The Ideal Woman Beyond the Kitchen and Feminism
By Linda A. Annan
As a young African woman who spent most of her life on the other side of the continent in Ghana, West Africa, I have been exposed to many interpretations of who and what an ideal woman is. At age thirteen, I was getting into cooking for the family, participating in the “womanly” duties of the house. This was an exciting yet frightening “position.” All the women in my life up until that moment did not fail to pass on to me what they had learned from their mothers: that an ideal woman or a woman of worth was one who could cook. I am sure there were more attributes to this woman, but the kitchen-woman was emphasized so much that an ideal woman to me became one who did and could cook for her family, cleaned dishes, did the laundry, swept or vacuumed the entire house. The ideal woman had been boxed and limited to the house, specifically the kitchen.
Years later, after being exposed to a woman different from what I knew—the kitchen- ideal-woman, I began to assess my personal views regarding this ideology. How do you take the best from both cultures and merge into one? I toyed with this thought up until recently when I realized how much of a box both cultures had compressed the ideal woman into. Each, in my opinion, was at an extreme.
Here's why: Take a place like Ghana for instance (I choose this country because it is my place of origin and where most of my experiences occurred) where there is great emphasis on the kitchen-ideal-woman to the extent of neglecting other necessary or I should say important attributes. And then there is Western culture in which the kitchen- ideal-woman is mentioned but not to the same degree as the latter. More emphasis however, is placed on the woman being able to stand on her feet or fight for her rights, which usually gravitates towards a feministic mindset; a place that, some argue, has robbed us of our natural beauties: the pluckiness of vulnerability, the tenderness of affection, sensitivity, and most importantly, our femininity. I realized that I had been exposed to two cultures that were unable to concretely define who an ideal woman was.

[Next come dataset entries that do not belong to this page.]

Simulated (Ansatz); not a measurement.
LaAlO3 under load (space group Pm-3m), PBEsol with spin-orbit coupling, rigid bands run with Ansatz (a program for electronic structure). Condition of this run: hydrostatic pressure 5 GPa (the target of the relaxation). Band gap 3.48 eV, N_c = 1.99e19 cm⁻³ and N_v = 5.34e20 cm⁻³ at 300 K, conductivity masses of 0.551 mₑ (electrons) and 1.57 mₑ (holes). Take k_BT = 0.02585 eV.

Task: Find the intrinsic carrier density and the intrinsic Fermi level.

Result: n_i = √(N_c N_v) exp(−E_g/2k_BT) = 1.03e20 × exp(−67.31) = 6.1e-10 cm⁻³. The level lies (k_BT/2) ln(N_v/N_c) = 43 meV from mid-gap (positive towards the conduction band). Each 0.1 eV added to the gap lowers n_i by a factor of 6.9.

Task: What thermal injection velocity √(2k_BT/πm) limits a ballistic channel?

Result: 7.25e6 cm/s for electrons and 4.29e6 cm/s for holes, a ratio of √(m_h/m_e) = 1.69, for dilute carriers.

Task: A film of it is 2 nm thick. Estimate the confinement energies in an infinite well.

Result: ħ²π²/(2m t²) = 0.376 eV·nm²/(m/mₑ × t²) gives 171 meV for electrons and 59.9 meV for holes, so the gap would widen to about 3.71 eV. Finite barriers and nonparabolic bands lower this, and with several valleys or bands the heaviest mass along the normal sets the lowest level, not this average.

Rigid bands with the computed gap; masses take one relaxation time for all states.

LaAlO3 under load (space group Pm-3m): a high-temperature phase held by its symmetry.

Neither of these women is an ideal woman in my eyes. Not the feminist who spends so much time screaming about her rights, (which I myself, I must confess, have fallen short of) or the woman who spends twenty hours in the kitchen every day because it makes her a better woman than the one who doesn't. Shouldn't the definition of an ideal woman be much deeper, stretching beyond household duties and feministic views we clutch so tightly to? Why can't an ideal woman be someone who takes the gifts she is blessed with (not only those to do with cooking and nurturing), and uses it to help others, planting lights in their hearts and smiles on their faces? This, I believe, deserves a much bigger space in our world's definition of who an ideal woman is. No, she doesn't neglect her gifts but utilizes them in the household, and she does not allow her rights as a human being to be trampled upon. Instead, she taps into the humanitarian in her, cultivates that quality the same way she cultivates the kitchen-woman qualities, and then allow these two women to merge together.
Sometimes I wonder how such a humane act like that of the humanitarian be ignored simply because it does not fit the traditional woman taught or I should say, created by some of our cultures.
This only convinces me that there cannot be a concrete universal definition of an ideal woman, because someone else's ideal woman may end up being another's worst.